These "Route Handlers" implement the IRouteHandler interface which only has a single method called "GetHttpHandler" which, as you probably guessed, returns an IHttpHandler. So, what is IHttpHandler? It is not a new interface, and is actually part of the System.Web namespace. This interface also supports just one method called ProcessRequest which takes an HttpContext. In the context of a normal ASP.NET application, the class that you are going to see which implements this is the Page class. If you are an ASP.NET developer I hope that you are familiar with the Page class, if not, then get a book! So, we have an Interface which returns an IHttpHandler, which in our case, is a page object.

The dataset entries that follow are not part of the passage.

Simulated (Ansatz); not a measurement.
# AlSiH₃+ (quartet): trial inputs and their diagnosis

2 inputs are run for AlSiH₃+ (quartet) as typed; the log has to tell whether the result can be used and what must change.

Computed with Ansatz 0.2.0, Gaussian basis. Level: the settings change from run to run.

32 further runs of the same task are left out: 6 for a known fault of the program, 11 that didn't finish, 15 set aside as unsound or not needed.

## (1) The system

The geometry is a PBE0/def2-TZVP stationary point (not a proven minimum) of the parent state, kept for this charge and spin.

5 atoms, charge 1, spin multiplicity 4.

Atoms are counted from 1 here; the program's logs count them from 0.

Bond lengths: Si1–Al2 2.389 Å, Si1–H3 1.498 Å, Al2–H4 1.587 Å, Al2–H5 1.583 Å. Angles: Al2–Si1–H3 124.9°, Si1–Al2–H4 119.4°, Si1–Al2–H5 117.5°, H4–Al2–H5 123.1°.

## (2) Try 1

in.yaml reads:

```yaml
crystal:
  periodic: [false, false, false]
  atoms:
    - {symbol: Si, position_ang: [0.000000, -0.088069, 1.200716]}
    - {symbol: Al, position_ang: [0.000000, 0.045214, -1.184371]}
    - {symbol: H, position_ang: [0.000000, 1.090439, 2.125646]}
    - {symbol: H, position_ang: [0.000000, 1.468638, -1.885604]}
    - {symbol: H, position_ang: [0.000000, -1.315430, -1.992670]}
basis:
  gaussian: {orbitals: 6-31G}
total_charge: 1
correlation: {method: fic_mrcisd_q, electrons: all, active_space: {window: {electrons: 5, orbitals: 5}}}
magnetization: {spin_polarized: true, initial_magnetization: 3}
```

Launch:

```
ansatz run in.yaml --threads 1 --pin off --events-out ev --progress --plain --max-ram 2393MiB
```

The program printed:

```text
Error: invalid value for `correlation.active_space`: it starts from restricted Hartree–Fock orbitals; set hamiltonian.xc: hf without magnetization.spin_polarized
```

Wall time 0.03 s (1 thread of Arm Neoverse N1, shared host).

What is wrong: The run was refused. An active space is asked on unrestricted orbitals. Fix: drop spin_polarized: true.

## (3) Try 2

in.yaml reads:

So, I hope you see where this is going. We are just matching a bunch of urls against our list of patterns, and then when we find a matching pattern we will use the associated IRouteHandler to get the IHttpHandler which is going to be able to respond to our request! It is actually a lot more simple than it sounds!
As we already said, in our case, the IRouteHandler is going to be returning a Page object. What page object? It doesn't really matter. We can map any number of urls to any number of Page objects. We could map all of our urls to a single Page object if we wanted. So, now that we know that we can map to any number of pages that we want, how does our IRouteHandler decided which page to map to? What kind of data do we get that allows it to make a decision? This is where the System.Web.Routing.RequestContext class comes in. The "GetHttpHandler" method that I mentioned above returns an IHttpHandler, but it also takes a parameter of type RequestContext. The RequestContext class contains has two properties, one is called "HttpContext" which is of type System.Web.HttpContextBase. The other is "RouteData" which is of type System.Web.Routing.RouteData.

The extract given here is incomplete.